How comparison stole my joy this month
You saw how I “kicked it up a notch” in April, but you haven’t heard yet how I struggled this month. I consider myself pretty honest, open person. I don’t expect to be any different on this blog, so here I am. Full disclosure.
Being part of the fitness industry requires me to stay up to date on trends, new exercises, eating plans, music, and a whole bunch of other things. I want to be knowledgeable in what I do so I’m constantly scouring the internet, facebook, and twitter for new information. I see lots of beautiful, fit women whom I admire.
However, I’ve found something recently start to creep into my mind.
I’ve written before about how I can still struggle with self-image and if someone is bigger (smaller), faster, or stronger. We all have an ideal of what we want to look like, and since I had been working so hard to meet that in April, I found that I was much more focused on it than in other months. I was constantly comparing and thinking about how I could get better.
I also found these thoughts often in my head,
♦ My arms aren’t toned enough.
♦ My thighs are too muscular.
♦ I’m not fast enough, strong enough…..
As if these thoughts aren’t bad enough, I become a “hater”. I start giving reasons (making excuses) as to why they are that way and I’m not.
♦ They don’t have 2 small kids with them all day!
♦ Of course they look like that, they don’t have kids.
♦ They have more money to spend on organic food and gym memberships…
And the envy spreads further and further.
And the dissatisfaction roots deeper and deeper.
At the end of the day, I’m a hot mess… unhappy with my work ethic, discipline, body, stage of life, financial situation, etc etc.
I am fit, healthy, energetic. I have one fabulous husband, 2 awesome kids and I am able to stay at home with my kids. Why on earth would I be struggling with these things?
I’m convinced that Satan is trying to get me down by taking away my zeal and passion for a healthy life, women, and for those women to walk with the Lord. I’m a threat to him!
♦ He knows that when I am focusing on myself, I can’t focus on my kids and hubby.
♦ He knows that when I am dissatisfed with my body, I can’t encourage a woman about hers.
♦ He knows that when I envy someone else, he has my heart in the wrong place.
So today I’m here to let you know that you aren’t alone. I am right here with you and I’m doing something about it.
I’m fighting back.
1.) Taking these thoughts captive as they enter my mind (2 Corinthians 10:4-5)

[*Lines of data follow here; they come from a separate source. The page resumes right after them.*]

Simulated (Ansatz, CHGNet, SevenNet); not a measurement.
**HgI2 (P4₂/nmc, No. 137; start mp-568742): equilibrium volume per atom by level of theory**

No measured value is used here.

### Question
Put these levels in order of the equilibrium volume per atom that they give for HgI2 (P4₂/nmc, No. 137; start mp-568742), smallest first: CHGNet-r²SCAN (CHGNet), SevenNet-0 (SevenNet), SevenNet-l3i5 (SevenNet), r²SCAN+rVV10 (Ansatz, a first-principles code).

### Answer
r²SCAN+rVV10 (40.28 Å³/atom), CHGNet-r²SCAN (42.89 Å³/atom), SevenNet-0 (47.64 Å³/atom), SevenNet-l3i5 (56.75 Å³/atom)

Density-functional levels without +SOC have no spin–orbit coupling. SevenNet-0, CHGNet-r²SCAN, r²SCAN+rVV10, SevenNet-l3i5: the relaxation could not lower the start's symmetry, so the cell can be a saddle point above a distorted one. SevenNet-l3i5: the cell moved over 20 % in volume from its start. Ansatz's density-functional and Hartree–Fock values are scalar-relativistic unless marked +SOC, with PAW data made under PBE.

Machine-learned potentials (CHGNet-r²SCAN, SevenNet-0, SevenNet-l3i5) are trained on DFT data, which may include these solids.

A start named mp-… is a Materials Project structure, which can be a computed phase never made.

2.) Stepping back and not reading as much info online
3.) Thanking God for what He has given me
4.) Remembering how far I’ve come, and not how far I have yet to go
Will you stand with me today? Are you struggling with anything like this? Stand firm. Remember that our fight is not against ourselves, the beautiful woman across the room, or our husbands. It’s against the one who seeks to kill, steal, and destroy. (Ephesians 6:12)Let’s arm ourselves for this battle and FIGHT!